SONDERLAGER IBBENBÜREN
This special camp (Sonderlager) existed from the end of 1941 until March 1945. The camp was deployed 0.5 kilometers (0.3 miles) from the town of Ibbenbüren (20 kilometers [12.4 miles] west of Osnabrück) in a specially built barracks installation (map 4a). Officially, the name of the camp was Sonderlager 1750.
Administratively and managerially, the camp was subordinate to the commanding officer of Defense District (Wehrkreis) VI, but, for its special purpose, it was subordinate to the Armed Forces High Command/Office of Counterintelligence (Oberkommando der Wehrmacht/Amt Abwehr).
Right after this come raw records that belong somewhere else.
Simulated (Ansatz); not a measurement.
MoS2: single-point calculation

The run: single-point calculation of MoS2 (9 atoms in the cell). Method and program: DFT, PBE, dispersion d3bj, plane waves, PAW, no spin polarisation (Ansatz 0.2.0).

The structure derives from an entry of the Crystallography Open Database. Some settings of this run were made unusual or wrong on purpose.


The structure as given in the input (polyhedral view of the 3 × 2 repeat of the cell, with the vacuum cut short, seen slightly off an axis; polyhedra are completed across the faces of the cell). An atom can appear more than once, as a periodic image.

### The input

The camp held Soviet prisoners of war (POWs) who were natives of Ukraine and whom the Germans had specially selected in POW camps as potential collaborators. In Sonderlager Ibbenbüren, the Germans evaluated the prisoners’ worth as propagandists and counterintelligence agents, for use in the occupied territory of Ukraine and in Germany itself, in POW work detachments (Arbeitskommandos), and in camps for eastern workers (Ostarbeiter).
SOURCES
Additional information about the Sonderlager Ibbenbüren can be found in the following publications: S. G. Chuev, Spetssluzhby Tret’ego reikha: Kniga II (St. Petersburg: Neva, 2003), pp. 248–249; and A. V. Okorokov, Osobyi front: Nemetskaia propaganda na Vostochnom fronte v gody Vtoroi mirovoi voiny (Moscow: Izdatel’stvo “Russkii put’,” 2007).